Therefore the mere fact that a class action is brought does not obviate the requirement that each intervening member of the class be able to establish a jurisdictional basis for his claim. Cf. Snyder v. Harris, 394 U.S. 332, 89 S. Ct. 1053, 22 L. Ed. 319 (1969). In this context, it appears that the Court in Oatis simply enunciated a rule of reason (with which this Court agrees): an individual who could file a timely charge with the EEOC need not do so, but may instead proceed directly to intervene as a member of the class action already brought, where, in light of the failure to resolve the matter on the charge filed with the EEOC by the named plaintiff, another filing would be a futile formality. The rule in Oatis would not apply to an individual whose claim would not have been a proper matter for EEOC or Court action at the time the class action was brought.
Even in a class action, then, where the discrimination alleged is not a continuing act, this Court would require all prospective intervenors to allege the date on which the alleged discriminatory act occurred, the date on which they filed charges with the EEOC, if any, and the EEOC disposition of the matter. Fed.R.Civ.P. 8(a) (1). Accord Hall v. Werthan Bag Corp., supra; Bowe v. Colgate-Palmolive Co., 272 F. Supp. 332 (S.D.Ind.1967). See, also, C. Wright, Federal Courts § 72 (1963 ed.); Alfonso *93 v. Hillsborough County Aviation Authority, 308 F.2d 724 (5th Cir. 1962); Steele v. Guaranty Trust Co. of New York, 164 F.2d 387 (2d Cir. 1947). Contra, Shipley v. Pittsburgh & L. E. R. Co., 70 F. Supp. 870 (W.D.Pa.1947).

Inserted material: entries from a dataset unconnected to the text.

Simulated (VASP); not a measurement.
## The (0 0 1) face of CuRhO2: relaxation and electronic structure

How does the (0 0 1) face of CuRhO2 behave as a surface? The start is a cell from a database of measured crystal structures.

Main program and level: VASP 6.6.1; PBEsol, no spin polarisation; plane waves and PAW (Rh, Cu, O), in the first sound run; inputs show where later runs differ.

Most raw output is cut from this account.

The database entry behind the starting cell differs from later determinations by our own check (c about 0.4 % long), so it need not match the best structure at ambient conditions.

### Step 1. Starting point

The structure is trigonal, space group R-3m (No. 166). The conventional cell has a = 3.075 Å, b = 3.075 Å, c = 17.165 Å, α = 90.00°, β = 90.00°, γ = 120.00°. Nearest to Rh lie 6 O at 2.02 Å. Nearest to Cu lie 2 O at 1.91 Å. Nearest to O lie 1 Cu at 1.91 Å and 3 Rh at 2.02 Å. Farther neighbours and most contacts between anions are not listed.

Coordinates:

As previously stated this Court does not find this case to be a proper class action and the discrimination complained of here is not continuing. Therefore it is clear that the intervenors are required to establish jurisdiction on an individual basis. See Cox v. United States Gypsum Co., 284 F. Supp. 74 (N.D. Ind.1968) reversed in part on the ground that the discriminatory acts were continuing, 60 LC ¶ 9230 (7th Cir. April 9, 1969). This is consistent with the general rule that for permissive intervention, the intervenors must establish independent grounds for jurisdiction. Hunt Tool Co. v. Moore, Inc., 212 F.2d 685, 688 (5th Cir. 1954); Isbrandtsen Co., Inc. v. S. S. Kokoh Maru, 263 F. Supp. 784 (S.D.N.Y.1966). See also Wright, supra, § 75; 4 Moore's Federal Practice ¶ 24.18.
It is ordered that the motion to dismiss is denied.
It is further ordered that the motion to strike is granted.
It is further ordered that the motion to intervene is granted on the condition that the intervenors file a complaint stating, in addition to the allegations in the complaint lodged on March 28, 1969, the date of discharge, the date on which a charge was filed with the EEOC and any action taken by the EEOC.
It is further ordered that the Clerk of the Court shall serve copies of this Memorandum and Order, by United States mail, upon the attorneys of record for the parties appearing in this cause.
ORDER TO STAY PROCEEDING
Plaintiff alleges that he was discriminatorily discharged by defendant on May 19, 1967. He properly filed a charge with the Equal Employment Opportunity Commission (hereinafter referred to as the EEOC), which forwarded the charge to the California Fair Employment Practices Commission and deferred action on the matter, pursuant to 42 U.S.C. § 2000e-5(b). The California Fair Employment Practices Commission found no cause for the charge, and the EEOC was requested to assume active jurisdiction. The EEOC did not investigate or consult with defendant on this matter. Pursuant to plaintiff's request, the EEOC notified him on February 13, 1968 by a form letter that efforts to resolve the matter by voluntary compliance had failed. Plaintiff then filed his complaint in this action.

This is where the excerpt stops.